The party’s turn to Thatcher was entirely predictable; she also dealt with inflation and structural economic problems, and her success in doing so has meant she dominates conceptions of right-wing economic governance. But like Shakespeare’s ghosts, her return should serve as a warning; a warning that the Conservatives may have ask questions a little deeper than ‘Is this person Margaret Thatcher?’ should they want to avoid shuffling off their electoral coil.
This was the first meaningful leadership selection in which Europe was not the central issue since David Cameron won the 2005 leadership contest, almost two decades ago. Now that the issue of Europe has now been decisively dispatched with - at least as the defining political issue of the day - the Conservative Party today is not so certain of either itself or its purpose. Throughout the Brexit negotiations membership of the party was divided into two old, but suddenly more distinctly opposed, camps; Eurosceptic and Europhile. That debate was won by the Eurosceptic wing, and the influence of the progressive Cameronites receded as Boris Johnson became leader and the 2019 election seeing an influx of Red Wall MPs, changing the makeup of the party.
But once the final victory of the Eurosceptic camp was secure, it became clear it wasn’t sure what else it believed in. When electing Johnson, the party had again made the decision that winning the next election was more important than ideological factors. What wasn’t accounted for was the fact that the reliance on the electability of Boris Johnson would mean that there were no ideological factors. A victim of its’ own success under the blonde bombshell, the party has sempt incapable of wielding the vast majority it won at the last election because it has been unsure of what its’ driving mission was beyond getting Brexit done.
Faced with economic challenges and a divided, listless party, reaching for Thatcher makes sense; she is a unifying figure, one that all ideological wings of the party respect. Anthony Seldon, historian and biographer of successive British prime ministers, said the tendency to hark back to Thatcher ‘has always been there but is accentuated at the moment because the party doesn’t know what it is or what it wants.’

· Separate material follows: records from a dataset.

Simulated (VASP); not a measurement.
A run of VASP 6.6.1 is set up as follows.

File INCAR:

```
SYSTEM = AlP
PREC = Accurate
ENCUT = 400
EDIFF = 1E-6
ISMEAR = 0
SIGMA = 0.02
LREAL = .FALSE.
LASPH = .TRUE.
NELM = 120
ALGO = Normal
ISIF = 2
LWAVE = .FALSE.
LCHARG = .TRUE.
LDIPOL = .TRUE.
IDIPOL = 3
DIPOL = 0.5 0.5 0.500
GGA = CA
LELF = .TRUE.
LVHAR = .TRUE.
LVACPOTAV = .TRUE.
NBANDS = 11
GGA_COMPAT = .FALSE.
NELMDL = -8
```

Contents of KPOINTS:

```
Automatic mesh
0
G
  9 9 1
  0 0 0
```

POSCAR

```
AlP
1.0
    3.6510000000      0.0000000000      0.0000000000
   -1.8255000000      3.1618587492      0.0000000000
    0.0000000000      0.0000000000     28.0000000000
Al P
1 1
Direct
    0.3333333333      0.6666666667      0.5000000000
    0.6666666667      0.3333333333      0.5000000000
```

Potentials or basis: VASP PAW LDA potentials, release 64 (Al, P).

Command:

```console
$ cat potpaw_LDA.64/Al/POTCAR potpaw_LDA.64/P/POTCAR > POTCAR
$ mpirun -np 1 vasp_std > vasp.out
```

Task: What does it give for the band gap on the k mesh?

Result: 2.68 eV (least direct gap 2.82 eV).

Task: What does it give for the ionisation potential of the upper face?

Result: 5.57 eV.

Her spectral presence is as inescapable as it is insufferable. Facing union trouble? Just do a Thatcher. Declining home ownership rates? A perilous unravelling of a keystone Thatcher policy. What are zoomers crying out for? A zoomer Thatcher. The big problem with Liz Truss? She didn’t learn from Thatcher. The big problem with Rishi Sunak’s New Year speech? He wasn’t Thatcher.
But this cargo-cult worship of Thatcher betrays an intellectual hinterland that seems barren, inert, stagnant. During the election campaign there was no indication of conservative values held beyond the economic; no mention of tradition, stability, security, community or family, no suggestion that society could be made into more than an aggregate of self-seeking individuals. Other than the buzzwords of ‘freedom’ and ‘opportunity’, the campaign singularly failed to outline a grand conservative vision for the future. Thatcher’s use as a leitmotif reduced the Conservative offering to low tax, high growth and precious little else.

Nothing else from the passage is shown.